Looking back at the unassuming bicycle and how it has shaped history.
You might find this hard to believe, but approximately 100 million bicycles are manufactured every year, with over 1 billion being used around the world today. Some might find this figure to be quite astounding, considering how dependent we are on automobiles and public transportation these days. Highways and freeways also make it unsafe for bicycles to be our main mode of transport. However, despite the challenges posed by the ugly urban beast that is traffic, cycling remains popular and relevant. Here’s a look at how it all started and how bicycles have evolved over the years.
Bicycles as we know today evolved in the 19th century. Its predecessor, the Laufmaschine (meaning ‘running machine’), was invented by German aristocrat Baron Karl von Drais in 1817. The Laufmaschine had a wooden frame holding together two iron wheels with a seat in between. Patented in 1818, it was steerable and had rear-wheel brakes but riders needed to use their feet to run and propel it into motion.
The Laufmaschine had many names - velocipede, dandy-horse and draisienne. It was speculated that von Drais developed it in response to the deaths of horses caused by crop failure in 1816. The Laufmaschine enjoyed a brief period of popularity, but it was significant. Its usage had spread throughout Europe and was continually improved upon by many innovators over the next few decades. Nonetheless, his contribution made Drais widely acknowledged as the father of the bicycle industry.
The pedalled Laufmaschine was neither stable nor a great ride, but it provided plenty of inspiration for improvement. One who was inspired was inventor James Starley. He discovered that an oversized front wheel would provide stability, and proceeded to introduce ‘penny-farthing’ in 1866. These oddly shaped machines became popular to the point that people started forming bicycle clubs and competed in races on them. It was much more comfortable than the ‘boneshakers’ and achieved higher speeds due to its reduced weight.

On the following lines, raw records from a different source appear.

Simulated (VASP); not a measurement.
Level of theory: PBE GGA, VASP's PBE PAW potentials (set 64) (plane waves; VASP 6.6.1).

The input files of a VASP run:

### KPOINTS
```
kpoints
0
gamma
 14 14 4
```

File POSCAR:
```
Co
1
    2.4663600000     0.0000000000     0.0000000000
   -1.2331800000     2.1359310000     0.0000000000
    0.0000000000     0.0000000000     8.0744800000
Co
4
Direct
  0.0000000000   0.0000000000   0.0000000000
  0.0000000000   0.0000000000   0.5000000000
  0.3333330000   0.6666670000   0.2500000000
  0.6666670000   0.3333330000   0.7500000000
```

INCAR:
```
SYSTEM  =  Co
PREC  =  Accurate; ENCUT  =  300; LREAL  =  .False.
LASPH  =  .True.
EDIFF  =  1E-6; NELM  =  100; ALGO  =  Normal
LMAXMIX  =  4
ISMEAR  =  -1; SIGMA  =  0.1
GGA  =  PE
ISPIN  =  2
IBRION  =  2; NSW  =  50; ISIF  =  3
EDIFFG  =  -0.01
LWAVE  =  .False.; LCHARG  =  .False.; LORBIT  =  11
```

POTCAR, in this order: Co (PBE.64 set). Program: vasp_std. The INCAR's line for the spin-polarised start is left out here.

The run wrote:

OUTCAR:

The ‘penny-farthing’ sparked a flurry of improvements over the next two decades. Clement Ader received a patent for rubberised wheels in 1868. Then, the unicycle was invented in the 1870s. Later, in 1876, Thomas Browett and W.H. Harrison patented an early version of the caliper brake. In 1878, George W.D. Scott and Henry Phillott patented the first change-speed gear before Henry J. Lawson patented the bicyclette. The adult tricycle then came around in the early 1880s. Bicycling eventually reached the mainstream when Thomas Stevens rode a high-wheeler bike on a journey around the globe in 1884.
Despite all these noteworthy developments, the ‘penny- farthing’ still had obvious safety disadvantages - it’s four-foot- high saddle was a hazard, and it could not travel uphill or downhill. That changed in 1885, when Englishman John Kemp Starley - James Starley’s nephew - perfected a “safety bicycle” that featured equal-sized wheels and a chain drive. This bicycle was called ‘Rover’. ‘Rover’ standardised bicycle design for the next 200 years with four basic aspects - safety, speed, control and comfort, ushering in the Golden Age of Bicycles. New developments in pedal-back brakes and pneumatic tyres followed shortly, cementing the bicycle’s place in history as a viable mode of transportation.
By the 1890s, the bike craze was all over the West: John Boyd Dunlop started the famous brand Dunlop as a manufacturer of pneumatic tyres for bicycles in Ireland; the prestigious Tour de France started off in 1903; the bicycle gave women unprecedented mobility and access to personal freedom, coming to symbolize the New Woman of the late 19th century. Even the Wright brothers started off as bicycle manufacturers, with their bicycle business funding and facilitating their flight research.
Meanwhile, bicycles also helped drive the development of roads as more people used them. The mass production of bicycles contributed to industrialisation, providing mechanisation and mass production knowledge that the likes of Ford and General Motors adopted. In fact, research in Uganda, Tanzania and Sri Lanka have shown that a bicycle alleviates poverty by increasing a family’s income by 35%, demonstrating its usefulness in one’s livelihood. Throughout its 200-year history, the bicycle has remained pretty much the same but that remarkable and evergreen simplicity has been the catalyst for some of the greatest engineering feats ever achieved by modern technology.